Re: [PATCH 1/8] iommu: Decouple iommu_present() from bus ops

From: Robin Murphy
Date: Mon Jan 30 2023 - 08:49:45 EST


On 2023-01-28 08:49, Baolu Lu wrote:
On 2023/1/27 23:43, Jason Gunthorpe wrote:
On Fri, Jan 27, 2023 at 03:19:55PM +0000, Robin Murphy wrote:

The current implementation of device_iommu_mapped() just dates back to when
dev->iommu_group was the only per-device thing we had, so in principle I
don't have any conceptual objection to redefining it in terms of "device has
ops" rather than "device has a group", but as things stand you'd still have
to do something about PPC first (I know Jason had been pushing on that, but
I've not kept track of where it got to).
PPC hasn't moved at all, AFAICT. In a few more months I'm going to
suggest we delete the special VFIO support due to it being broken,
distros already having turned it off and nobody caring enough to fix
it..

What does device_iommu_mapped() even really mean?

Looking at usages..

These are fixing SOC HW bugs/issues - the desire seems to be "is the SOC's
IOMMU enabled"

drivers/char/agp/intel-gtt.c: device_iommu_mapped(&intel_private.pcidev->dev));
drivers/dma/sh/rcar-dmac.c:     if (device_iommu_mapped(&pdev->dev))
drivers/gpu/drm/i915/i915_utils.c:      if (device_iommu_mapped(i915->drm.dev))
?
drivers/usb/dwc3/dwc3-xilinx.c: if (of_dma_is_coherent(dev->of_node) || device_iommu_mapped(dev)) {
drivers/usb/host/xhci.c:        if (!(xhci->quirks & XHCI_ZERO_64B_REGS) || !device_iommu_mapped(dev))
drivers/crypto/qat/qat_common/adf_sriov.c:      if (!device_iommu_mapped(&pdev->dev))
?

These seem to be trying to decide if iommu_domain's can be used (and
they can't be on power):

drivers/gpu/drm/msm/msm_drv.c:  if (device_iommu_mapped(mdp_dev))
drivers/gpu/drm/msm/msm_drv.c:          device_iommu_mapped(dev->dev) ||
drivers/gpu/drm/msm/msm_drv.c: device_iommu_mapped(dev->dev->parent);
drivers/gpu/drm/nouveau/nvkm/engine/device/tegra.c:     if (device_iommu_mapped(dev)) {
drivers/gpu/drm/rockchip/rockchip_drm_drv.c:    if (!device_iommu_mapped(dev))
drivers/gpu/drm/tegra/uapi.c:   if (device_iommu_mapped(client->base.dev) && client->ops->can_use_memory_ctx) {
drivers/gpu/host1x/context.c:           if (!fwspec || !device_iommu_mapped(&ctx->dev)) {
drivers/infiniband/hw/usnic/usnic_ib_main.c:    if (!device_iommu_mapped(&pdev->dev)) {

Yikes, trying to map DMA addresses programmed into devices back to CPU addresses:

drivers/misc/habanalabs/common/debugfs.c: if (!user_address || device_iommu_mapped(&hdev->pdev->dev)) {
drivers/misc/habanalabs/gaudi2/gaudi2.c:                if (!device_iommu_mapped(&hdev->pdev->dev))
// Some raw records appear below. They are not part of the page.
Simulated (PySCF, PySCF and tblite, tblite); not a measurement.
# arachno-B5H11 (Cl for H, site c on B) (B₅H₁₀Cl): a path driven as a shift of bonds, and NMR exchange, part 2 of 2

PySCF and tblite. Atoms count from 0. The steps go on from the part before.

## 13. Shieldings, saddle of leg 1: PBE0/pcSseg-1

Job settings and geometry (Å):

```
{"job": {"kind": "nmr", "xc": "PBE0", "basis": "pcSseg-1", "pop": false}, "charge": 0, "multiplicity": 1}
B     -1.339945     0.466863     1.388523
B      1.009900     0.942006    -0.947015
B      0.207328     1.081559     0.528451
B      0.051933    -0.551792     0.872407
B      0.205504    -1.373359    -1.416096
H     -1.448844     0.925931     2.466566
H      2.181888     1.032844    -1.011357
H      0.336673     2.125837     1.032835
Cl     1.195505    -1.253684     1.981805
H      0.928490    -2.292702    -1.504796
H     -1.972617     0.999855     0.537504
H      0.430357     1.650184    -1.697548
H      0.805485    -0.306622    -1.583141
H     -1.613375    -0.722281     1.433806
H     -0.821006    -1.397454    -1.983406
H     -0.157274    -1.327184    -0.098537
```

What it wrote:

And then sequencing the call to iommu_probe_device() which doesn't
apply to power:

drivers/acpi/scan.c:    if (!err && dev->bus && !device_iommu_mapped(dev))
drivers/iommu/of_iommu.c:       if (!err && dev->bus && !device_iommu_mapped(dev))

Leaving these:

arch/powerpc/kernel/eeh.c:      if (device_iommu_mapped(dev)) {

This is only used to support eeh_iommu_group_to_pe which is only
caleld by vfio_iommu_spapr_tce.c. Since power vfio doesn't work right
now this is uncallable, and when power is fixed this will work
properly.

Oh wow, I should have looked at more context... Even better, this one is already just an elaborate "if (true)" - it has been impossible for dev_has_iommu_table() to return 0 since at least 2015 :D
arch/powerpc/kernel/iommu.c:    if (device_iommu_mapped(dev)) {
arch/powerpc/kernel/iommu.c:    if (!device_iommu_mapped(dev)) {

These should both be replaced with some kind of 'device has iommu group', since
it is really driving ppc unique group logic.

And in fact those appear to mostly serve for printing debug messages; if we made iommu_group_add_device() return -EBUSY for duplicate calls (not necessarily a bad idea anyway vs. relying on the noisy failure of sysfs_create_link()), they could arguably just go.

All in all, it's only actually the habanalabs ones that I'm slightly wary of, since they're effectively (mis)using device_iommu_mapped() to infer the DMA ops implementation, which could potentially go wrong (or at least *more* wrong) on POWER with this change. I guess the saving grace is that although they are available on PCIe-interfaced modules, the userspace driver stack seems to be implicitly x86_64-only - as far as I could tell from a quick poke around their site and documentation, which doesn't appear to acknowledge the concept of CPU architectures at all - so the chances of anyone actually trying to use the kernel drivers in anger on POWER seem minimal.

Thanks,
Robin.

So, I'd say Baolu's approach is the right thing, just replace the
above two in ppc with something else.

Thank you both. I will follow up a series later.

Best regards,
baolu